Rule #1: Men don't use skin care products. I don't care if you have dry skin, oily skin, ora giant pimple. For women there are about 37 thousand little liquid or creme filled bottles that can be purchased for $50 bucks a pop that cure these problems, for men it is much simpler, we have one -- a bar of Ivory soap, no fragrances, or girly "moisturizers," in fact, it'll barely clean you. As a man, if your skin isn't semi-reptilian in texture, you are doing it wrong.

Rule #2: Men don't style their hair. I'll concede on allowing you to use a comb once a day, but other than that, a real man won't give a damn. Men should never use anything that makes their ends un-split, or their hair less unkempt. If you have to look presentable then get a crew cut, otherwise, toss a hat on it and call it a day.

Rule #3: Men like sweatpants. Men should have no need to dress up for anything. Jeans are acceptable at all times. Additionally, men should wait as long as possible between washings. Men hate laundry, so an item can be worn until your strongest cologne no longer covers up the odor. Also, when doing laundry, whites can be washed in the same load as colors, and it is definitely unacceptable to make any sort of effort at stain-removal - if the machine can't remove it, then the stain was meant to be there. A real man considers a stain to be destiny.

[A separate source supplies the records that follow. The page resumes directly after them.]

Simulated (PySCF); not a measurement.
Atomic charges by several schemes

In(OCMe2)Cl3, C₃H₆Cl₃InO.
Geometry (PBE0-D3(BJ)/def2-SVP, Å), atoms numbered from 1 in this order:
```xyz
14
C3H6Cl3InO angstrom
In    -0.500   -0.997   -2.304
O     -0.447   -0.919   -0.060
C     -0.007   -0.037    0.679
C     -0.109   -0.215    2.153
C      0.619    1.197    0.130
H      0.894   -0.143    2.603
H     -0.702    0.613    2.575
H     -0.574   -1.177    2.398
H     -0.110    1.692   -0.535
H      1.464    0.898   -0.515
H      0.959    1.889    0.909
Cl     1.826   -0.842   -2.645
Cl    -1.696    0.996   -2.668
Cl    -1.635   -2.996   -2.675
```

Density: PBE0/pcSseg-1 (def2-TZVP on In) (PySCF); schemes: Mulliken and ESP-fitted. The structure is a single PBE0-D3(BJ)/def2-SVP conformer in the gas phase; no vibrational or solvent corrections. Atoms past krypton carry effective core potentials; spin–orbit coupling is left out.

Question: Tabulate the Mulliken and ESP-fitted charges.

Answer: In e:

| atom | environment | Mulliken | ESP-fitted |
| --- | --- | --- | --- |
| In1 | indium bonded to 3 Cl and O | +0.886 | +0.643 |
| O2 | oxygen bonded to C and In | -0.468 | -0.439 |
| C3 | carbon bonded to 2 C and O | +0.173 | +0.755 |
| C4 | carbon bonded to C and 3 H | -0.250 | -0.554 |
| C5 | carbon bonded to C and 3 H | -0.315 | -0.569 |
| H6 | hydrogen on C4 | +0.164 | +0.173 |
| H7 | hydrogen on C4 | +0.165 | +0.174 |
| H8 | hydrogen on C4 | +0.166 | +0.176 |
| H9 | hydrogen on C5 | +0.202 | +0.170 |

Rule #4: Men have gas. Men will never hold back or apologize for their gaseous emissions. Burps and farts can go unannounced, and are in fact to be applauded by other men, for loudness and perhaps also stench. While unpleasant, a real man will always take credit for a particularly rancid fart, as it surely asserts his dominance over males who don't eat as much meat.

Which brings us to:

Rule #5: Men like to eat meat. Knowing that a cute little animal died to make your dinner tastier is one of those things that can make a man remember why life is good. Men not only like meat, but we like it as close to raw as possible, however, not entirely raw, because men also love fire, and therefore we must join our two passions in what is known as a barbecue.

So there you have it, the rules for how to be more manly. Soon me and my army of sweat-stained-wifebeater-wearing manly men will move in to deprogram those poor souls whose "Queer Eye" watching girlfriends have brainwashed into metrosexuality.